A bridge just far enough.
Playing Day of Infamy reminds me of playing the original Call of Duty over a LAN network at a sleepover at a friend’s house as a teenager. It was just the two of us stalking suspiciously around these ruined French villages and snow-blasted Soviet bunkers. At any moment we could round a corner and get instantly gibbed by a nearby parent-awakeningly-loud shot from a bolt-action rifle. The actual combat didn’t last long, but it was all about the palm-sweatingly intense build-up to that life-or-death moment. This is the true appeal of more realistic FPS games to me – and Day of Infamy seems to get it.

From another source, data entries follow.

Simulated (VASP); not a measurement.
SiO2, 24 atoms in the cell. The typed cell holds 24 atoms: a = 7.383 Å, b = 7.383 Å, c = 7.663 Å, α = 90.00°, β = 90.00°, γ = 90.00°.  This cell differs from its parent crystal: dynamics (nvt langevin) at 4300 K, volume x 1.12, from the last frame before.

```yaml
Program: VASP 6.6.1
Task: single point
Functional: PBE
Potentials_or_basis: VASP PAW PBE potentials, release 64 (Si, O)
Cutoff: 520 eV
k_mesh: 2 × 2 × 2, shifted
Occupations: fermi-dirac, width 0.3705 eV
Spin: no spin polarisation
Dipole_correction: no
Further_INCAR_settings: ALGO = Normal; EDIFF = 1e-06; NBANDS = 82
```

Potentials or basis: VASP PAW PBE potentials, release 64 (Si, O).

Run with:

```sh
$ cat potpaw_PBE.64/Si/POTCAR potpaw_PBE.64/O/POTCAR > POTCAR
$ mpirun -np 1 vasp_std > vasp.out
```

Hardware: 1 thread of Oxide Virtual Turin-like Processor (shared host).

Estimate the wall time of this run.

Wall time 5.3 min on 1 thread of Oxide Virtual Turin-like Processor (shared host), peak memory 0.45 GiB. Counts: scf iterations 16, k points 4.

Day of Infamy is a multiplayer FPS set in that classic game-inspiring conflict called World War II. What’s immediately apparent when you get started in any of the modes is the great attention to atmosphere. When I loaded into my first game – starting off on the beach of a Normandy landing styled map – it was a microcosm of every Hoo-rah World War II movie I’d ever seen. Playing as the Americans, I heard a commanding officer say something like “Ah’ don’t give a good God damn if we’re outnumbered. The brass told us to take this position!” before I knew it, the entire squad of US marines was charging up the beaches around me, yelling out enemy positions, screaming in pain or confusion; Nazi bullets snapping off nearby cover as I dashed behind a rocky outcropping.
I levelled my shaky rifle, the recoil knocking my aim off with every shot, barely able to tell if I’d manage to kill some far-off Nazi or not. Every time I reloaded my weapon, my soldier would nervously mumble “Oh shit… Oh shit…” or “C’mon, godamnit!” as his shaky hands loaded in the next round. I could practically feel my heart in my throat hearing footsteps approaching my position, angry german voices rising in volume. I whipped out my pistol and fired it in a desperate frenzy; bullets pinging off nearby surroundings – death only ever a second away. I barely had time to register that the two black-uniformed corpses in front of me were no longer moving before a mortar dropped nearby, my vision blurring, a tinny whine piercing my ears. As I sprinted into the scant cover of a nearby ruined building, I was just thinking: “Wow, this is great!”
It’s interesting, because Day of Infamy comes from the makers of Insurgency – a modern-style military shooter which I found to be tiresomely generic and boring. However, with this go around, I really feel like they’ve realized a key fact: atmosphere matters. Even in its present alpha version – rather than feeling like a threadbare preview of the final game – Day of Infamy feels like a fleshed out, immediate experience. There’s already a wide variety of different classes to play: from your tommy-gun wielding assault troopers, to snipers. Even an absolutely horrific flamethrower is on offer (you’d better believe you’ll hear some blood-curdling screams when you get killed by it). There are already three different fully implemented factions – including the Americans, Nazis and Commonwealth forces (that’s the Brits!). There’s a handy command wheel which allows you to quickly communicate important information, such as whether you need someone to radio in a mortar strike. Working together with your team feels very intuitive.
As well as pitched multiplayer team battles – where you capture objectives to gain more re-enforcement waves – there’s also single-player and co-operative modes where you can take on the AI by yourself or with a buddy. It’s surprising how enjoyable these modes already are. I had one particularly fun mission where I was patrolling with my squad through a battered French town, with my AI allies being smart enough to duck behind cover, throw smoke grenades to obscure enemy fire, and generally hold their own. Also, the enemy seemed to be setting up canny ambushes: going prone and laying down rifle fire on our squad from the high ground. It was very tense as the squad slowly got whittled down, with me taking control of another solider with each death. When I cracked the mission, it was fist-pumpingly satisfying. The only thing that seems really missing from Day of Infamy so far is the lack of persistent rewards or any sort of a campaign mode to tie together the disparate missions. Other than that little niggle though, Day of Infamy looks like it might be a D-Day of World War II FPSes – pushing back the tide for the setting after Call of Duty and its ilk have neglected it for so long. Expect me to fighting on the beaches, fighting on the hills and reviewing the full version of Day of Infamy when it lands under a hail of bullets.